I have a few questions being the secure network geek I am…
How is the remote monitoring/control and logging of this SAFE NPM Module health state planned/designed to be managed/debugged interactively by support staff when the need arises?
fyi- Apstra claims they have autonomous networking all figured out with L2 VXLANS over Secure IP in the DC, however I can tell you there will always be a need for the above.
Has anyone looked at Log4j like type capability a la Winston having what this module will generate as health/state info in log form to have it equipped with a false positive filter on a smart restful api which can send module generated health/state data as accumulated to 2 or more running Management App Nodes living in a Support Network CUG using mcast/groupcasts organized as Layer 5/4 to send it out so the info can be accessed/analysed and re-routed stored other Vaults for later reference/analysis/reporting by support staff via their Browsers?

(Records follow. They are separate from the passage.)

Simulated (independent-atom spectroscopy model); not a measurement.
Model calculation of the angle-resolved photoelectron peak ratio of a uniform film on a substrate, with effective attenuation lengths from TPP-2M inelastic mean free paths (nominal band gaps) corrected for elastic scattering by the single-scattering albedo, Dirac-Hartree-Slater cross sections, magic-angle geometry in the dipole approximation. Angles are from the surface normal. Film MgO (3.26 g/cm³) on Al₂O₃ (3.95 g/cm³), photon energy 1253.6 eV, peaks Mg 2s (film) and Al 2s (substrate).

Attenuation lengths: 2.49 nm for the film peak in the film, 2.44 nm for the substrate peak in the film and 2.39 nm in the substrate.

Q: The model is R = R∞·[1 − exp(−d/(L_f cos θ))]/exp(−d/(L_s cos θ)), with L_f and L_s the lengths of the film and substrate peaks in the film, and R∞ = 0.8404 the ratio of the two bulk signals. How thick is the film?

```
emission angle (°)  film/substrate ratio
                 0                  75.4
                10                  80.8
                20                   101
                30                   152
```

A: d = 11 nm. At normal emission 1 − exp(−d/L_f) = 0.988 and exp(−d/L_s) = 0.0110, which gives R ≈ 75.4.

Any thoughts using C2 like management of this module logging of health info/state to ensure a secure chain of custody through the network so the log info cant be faked by a rogue module?
Other info which might be useful:
Also if anyone is interested there is a LGPL V2 licensed project still accessible on sourceforge.net (sf.net) called “Sherlock” that we (ex-Platespin core founding engineering group) created back in 2004 using Log4J to collect syslog relay data from network devices which was C2 compliant (milspec stuff) and stored in C2 compliant and organized flat file hierarchy with a back end post-processor written in Perl using Regex to dump to a RDBMS so we could get at it with a report server, it might be useful as a reference…
I am really thinking about how SAFE Network keeps track of itself in terms of state/health and also keeps track of the network environment on which it rides… If you can point me to some links which talk about this I would be grateful and might be able to contribute thereafter : ) R2
thanks for moving this into its own thread/topic: )
The state/health of the network I think should be considered when relocating vaults and that means knowing
I am just putting out a few ideas out here below and hopefully any replies will help me to better understand how this is treated in Alpha 2 and beyond…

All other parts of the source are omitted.